Lesson Five: Surprise Repetition





Watching the above scene you'll see the set up is the standard scene we've seen dozens of times: Calm down someone who is hysterical by slapping them. ("The Producers" may have the greatest of all of these -- "I'm in pain. And I'm wet. And I'm still hysterical.")



So the set up (expectation) is the person will be calmed down by a slap. ZAZ (writers/directors of AIRPLANE! -- the team of David Zucker, Jim Abrahams and Jerry Zucker) took the situation further and through repetition got the laugh.


Other examples of this include the stateroom scene from the Marx Brothers in "A Night at the Opera." The well-known gag there is person after person piling into a small room -- comedy from surprise repetition.

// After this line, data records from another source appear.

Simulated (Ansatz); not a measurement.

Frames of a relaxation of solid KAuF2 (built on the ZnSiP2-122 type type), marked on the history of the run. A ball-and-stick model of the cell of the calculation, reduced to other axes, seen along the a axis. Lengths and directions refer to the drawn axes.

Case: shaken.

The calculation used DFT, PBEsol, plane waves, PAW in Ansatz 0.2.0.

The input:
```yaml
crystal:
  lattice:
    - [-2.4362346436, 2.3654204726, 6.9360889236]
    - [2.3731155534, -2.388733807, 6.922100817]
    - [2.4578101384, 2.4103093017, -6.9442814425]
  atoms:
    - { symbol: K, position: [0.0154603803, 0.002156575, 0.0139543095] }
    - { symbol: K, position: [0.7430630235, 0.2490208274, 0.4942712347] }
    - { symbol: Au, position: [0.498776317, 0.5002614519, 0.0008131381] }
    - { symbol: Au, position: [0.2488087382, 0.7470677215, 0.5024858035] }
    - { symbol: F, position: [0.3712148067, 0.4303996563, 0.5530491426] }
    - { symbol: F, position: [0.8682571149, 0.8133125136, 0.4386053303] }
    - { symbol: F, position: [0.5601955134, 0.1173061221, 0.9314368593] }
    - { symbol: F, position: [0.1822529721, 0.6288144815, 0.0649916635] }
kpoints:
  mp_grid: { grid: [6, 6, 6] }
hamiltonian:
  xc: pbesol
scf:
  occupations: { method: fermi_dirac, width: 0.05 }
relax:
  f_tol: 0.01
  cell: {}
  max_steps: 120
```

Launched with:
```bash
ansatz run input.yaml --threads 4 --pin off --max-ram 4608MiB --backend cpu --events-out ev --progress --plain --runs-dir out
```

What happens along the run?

Another classic is from "Your Show of Shows" entitled "Vacant Holsters" (a pre-"Blazing Saddles" western spoof scripted at least in part by Mel Brooks). In that sketch the opening shows the hero tossing down a cigarette and putting it out. Then another. And another. Ashtray full of them. Set up then repetition for laugh.



The AIRPLANE! example shown demonstrates how ZAZ took that basic structure and realized you could get incrementally more absurd with the repetition. Instead of simply repeating the same object or action you could get crazier as the gag grew. A new twist on the old gag structure from a comedy classic.